Have you heard? A U.S. House committee has introduced new legislation aiming to define what it means to be a “joint employer.” The legislation states that an employer must “directly, actually and immediately” exercise significant control over the business.
In this case, the business is defined as “the primary elements of employment.” This is designed to clarify who is liable for a violation of workers’ rights.
The bill, called the Save Local Business Act, would essentially countermand the 2015 Browning-Ferris Industries case where the National Labor Relations Board (NLRB) expanded the joint labor standard to include anyone who has even “indirect” control.
If the bill becomes law, it would be entered as an update to the National Labor Relations Act and the Fair Labor Standards Act.
In the meantime, the International Franchise Association has come out in support of the bill, stating that it would add clarity to franchises across the country when it comes to the unlimited joint employer setup.

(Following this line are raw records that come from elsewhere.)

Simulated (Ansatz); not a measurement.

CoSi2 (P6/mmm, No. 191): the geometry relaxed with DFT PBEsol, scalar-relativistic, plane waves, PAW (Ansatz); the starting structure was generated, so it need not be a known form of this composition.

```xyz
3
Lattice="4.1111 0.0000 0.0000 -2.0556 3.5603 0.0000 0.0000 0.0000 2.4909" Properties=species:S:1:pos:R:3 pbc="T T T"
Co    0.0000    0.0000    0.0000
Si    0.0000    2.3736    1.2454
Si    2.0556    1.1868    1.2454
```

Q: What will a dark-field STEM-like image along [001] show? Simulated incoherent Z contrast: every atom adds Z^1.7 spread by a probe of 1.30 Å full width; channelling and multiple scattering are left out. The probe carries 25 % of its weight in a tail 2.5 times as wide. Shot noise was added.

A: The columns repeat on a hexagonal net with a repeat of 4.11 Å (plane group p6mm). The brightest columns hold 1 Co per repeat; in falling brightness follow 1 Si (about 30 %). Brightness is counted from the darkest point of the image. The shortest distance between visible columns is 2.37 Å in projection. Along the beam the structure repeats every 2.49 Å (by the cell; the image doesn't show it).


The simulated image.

Still, there are two sides to every story, and supporters of the NLRB’s efforts maintain that when a franchisor can’t be held liable for a workplace violation, it creates what they call a “fissured economy,” where the larger and more powerful entity aren’t responsible for violations even if they profit from the work being done in said workplaces.
One thing quite notable about this bill is that it had bipartisan support. Of course, there’s no word on how the bill will fair as it passes through Congress and does or does not land on the president’s desk.